Lectio Divina is a method with which Christians have been prayerfully engaging the Scriptures for at least 1000 years. The practice uses Scripture to foster a dialogue and encounter with the indwelling Trinity: Father, Son, and Holy Spirit.
Choose a short Scripture passage. It could be a passage from this Sunday's Mass readings, your favorite Book of the Bible, picked at random, or whatever inspires you.
Pray to the Holy Spirit, asking Him to guide your prayer.
The Daily Examen is a quick prayer to help you see where God was active in your day. Usually done for 15 to 20 minutes at the end of a day, the prayer was popularized by St. Ignatius Loyola, the founder of the Jesuit Orders, in his classic text the Spiritual Exercises.
Use the five easy steps to pray the Examen every day, and soon you'll begin to see God's presence more easily.
Remember that you're in the presence of God in a special way when you pray. Ask God for help in your prayer.
Recall two or three things that happened today for which you are especially grateful. Savor them. Then thank God for these gifts.
Review your day from start to finish, noticing where you experienced God's presence. Notice everything from large to small: from an enjoyable interaction with a friend to the feel of the sun on your face. When did you love? When were you loved?
You may have sinned today or done something you regret. Express your sorrow to God and ask for forgiveness. If it's a grave sin, pray about seeking forgiveness from the person offended, or the sacrament of Reconciliation.

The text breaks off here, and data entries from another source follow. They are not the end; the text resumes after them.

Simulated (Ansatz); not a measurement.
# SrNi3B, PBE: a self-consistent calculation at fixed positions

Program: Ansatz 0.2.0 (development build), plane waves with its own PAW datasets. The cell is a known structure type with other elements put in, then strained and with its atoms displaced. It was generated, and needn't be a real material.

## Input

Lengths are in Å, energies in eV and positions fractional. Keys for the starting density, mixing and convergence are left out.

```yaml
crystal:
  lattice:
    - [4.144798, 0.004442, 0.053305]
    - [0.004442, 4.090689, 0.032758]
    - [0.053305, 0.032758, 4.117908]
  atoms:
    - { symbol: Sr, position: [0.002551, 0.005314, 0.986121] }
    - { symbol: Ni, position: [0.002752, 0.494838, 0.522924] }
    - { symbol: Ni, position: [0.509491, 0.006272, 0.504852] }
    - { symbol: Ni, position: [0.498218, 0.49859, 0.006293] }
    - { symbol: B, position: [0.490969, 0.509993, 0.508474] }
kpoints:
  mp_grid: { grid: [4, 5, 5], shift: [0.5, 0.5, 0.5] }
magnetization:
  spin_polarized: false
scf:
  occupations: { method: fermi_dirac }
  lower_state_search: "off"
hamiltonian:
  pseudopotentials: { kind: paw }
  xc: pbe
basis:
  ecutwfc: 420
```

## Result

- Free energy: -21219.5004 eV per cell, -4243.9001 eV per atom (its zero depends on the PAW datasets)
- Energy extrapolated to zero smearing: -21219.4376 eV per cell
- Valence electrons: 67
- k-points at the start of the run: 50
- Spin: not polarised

You may want to return to a meaningful part of your prayer and speak to God about how you felt. At the close of the prayer, ask for God's grace for the following day.
The source of Centering Prayer is the indwelling Trinity: Father, Son, and Holy Spirit. The focus is deepening our personal relationship with the living Christ, and is a movement beyond conversation with Christ to communion with Him. Rather than being limited to the "felt" presence of God, it is a deepening of faith in God's abiding presence in us. For a more complete explanation of Centering Prayer, read Open Mind Open Heart by Fr. Thomas Keating.
1. Choose a sacred word as the symbol of your intention to consent to God's presence and action within.
2. Sitting comfortably and with eyes closed, settle briefly and silently introduce the sacred word as the symbol of your consent to God's presence and action within.
3. When engaged with your thoughts, return ever-so-gently to the sacred word.
4. At the end of the prayer period (20-30 minutes), remain in silence with eyes closed for a couple of minutes.